12/02/2016 05:37 GMT | Updated 11/02/2017 05:12 GMT

The Alarming Cynicism Behind 'The Kid's Menu'


It was the last weekend in January and my eldest daughter's 13th birthday. We celebrated with a 'family day' that mostly involved me making her favourite meals followed by birthday cake with grandparents. For a transition into adolescence it was pretty tame. Actually it was worse than that - it was a very lame celebration.

My husband and I had both been working flat out in the weeks running up to it, but, as our deadlines were met and the workload subsided, we felt horribly bad about it all. So bad in fact that we decided to book lunch at a very exclusive local fish restaurant as a belated celebration.

With our guilt-ridden hearts heaved into our wallets we handed our coats to the immaculately dressed waitress who took us to our seats. We were painfully aware that we weren't going to get off lightly and that the Kid's Menu was unlikely to get a look in.

Our eldest, now 17, is a rampantly ravenous carnivore who eats like a caveman on steroids when only slightly peckish. He would be ordering as much as he could feasibly get away with within the constraints of his loose interpretation of 'manners'. Sure enough, despite the speciality being fish dishes, he opted for a slow cooked ox cheek concoction and a couple of mountainous side dishes.

The birthday girl went for something she wouldn't get at home (still on the full-priced adult menu) - braised duck, parsnip mash and red cabbage. We don't eat much duck at home because it's not the most economical choice for feeding a big family. Our third born has nauseatingly sophisticated tastes for a 10 year old. He opted, despite the urgent persuasions of my husband and his wallet, for pan fried local huss with mussels and promised - on pain of missing pudding - to eat the lot, and was true to his word.

We turned, hope of a reasonable bill evaporating from our hearts, to our youngest. She had a children's menu, complete with cryptic word search in front of her. I clasped what little hope was left and put on my most enthusiastic tones. I knew there was one way to persuade her and it started by working backwards. If I was going to get her to commit to the kid's menu I needed to sell in the pudding.

This was easy. One of the options was a 'gooey chocolate brownie with ice cream' and therefore the easiest sell I have ever had to make. The starter we went for was chopped veg and dips - again, pretty easy as she was the only one having a starter and therefore felt vastly superior to the rest of us. The main course was likely to be the biggest stumbling block and, sure enough, my heart sank.

We were back in the land of fish fingers (albeit hand crafted fish 'thumbs') and chips, pizza, sausages, chicken goujons and a complete famine when it came to anything resembling a vegetable. It made me wonder why, when feeding these growing bodies, we decide that they are unlikely to eat anything too adventurous so we only supply what we assume they will eat. That option is invariably bland, generally processed and almost always void of any real nutritional value. These little people rely even more heavily than their parents on real and varied nutrition and their attitudes to food, both in terms of adventurous tasting and experience - as well as an occasion for social interaction - are forming with every mouthful. This is overwhelmingly the case in the event of a celebratory meal.

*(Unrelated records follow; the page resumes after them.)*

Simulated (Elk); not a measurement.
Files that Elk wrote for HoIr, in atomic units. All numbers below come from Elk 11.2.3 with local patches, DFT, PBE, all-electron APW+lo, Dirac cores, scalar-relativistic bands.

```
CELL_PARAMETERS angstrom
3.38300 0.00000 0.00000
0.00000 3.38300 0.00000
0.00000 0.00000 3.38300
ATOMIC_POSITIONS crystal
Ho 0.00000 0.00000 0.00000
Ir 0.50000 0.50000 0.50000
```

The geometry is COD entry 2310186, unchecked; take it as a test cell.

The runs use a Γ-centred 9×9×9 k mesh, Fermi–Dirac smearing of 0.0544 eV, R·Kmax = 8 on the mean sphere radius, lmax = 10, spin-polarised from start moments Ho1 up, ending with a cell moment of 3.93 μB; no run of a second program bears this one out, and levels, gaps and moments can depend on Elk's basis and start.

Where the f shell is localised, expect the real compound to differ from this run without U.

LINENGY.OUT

Adults get to try something new, unusual or otherwise difficult to produce at home; children get fobbed off with reheated freezer debris. I think encouraging interests in new food is a good thing but there aren't many restaurants that do this for children. Perhaps children aren't interested in, or tempted by, the food on the adult menu but isn't this partly because they don't get an opportunity to try it?

Potentially there are alternatives to the tedious predictability of the Kid's Menu. Some places will do half size adult portions, or an adult starter as a kid's meal. You could get a spare plate for a tapas-style selection of the adult meals so children are in on the experience and out of the processed food loop. The act of sharing in itself is unifying and the overall point of a communal meal after all.

There is a further bonus to these options too: it generally works out cheaper. Plus, it can even provoke a couple of monosyllabic teenagers into conversation, and that on its own, is a triumph that makes any restaurant bill worthwhile.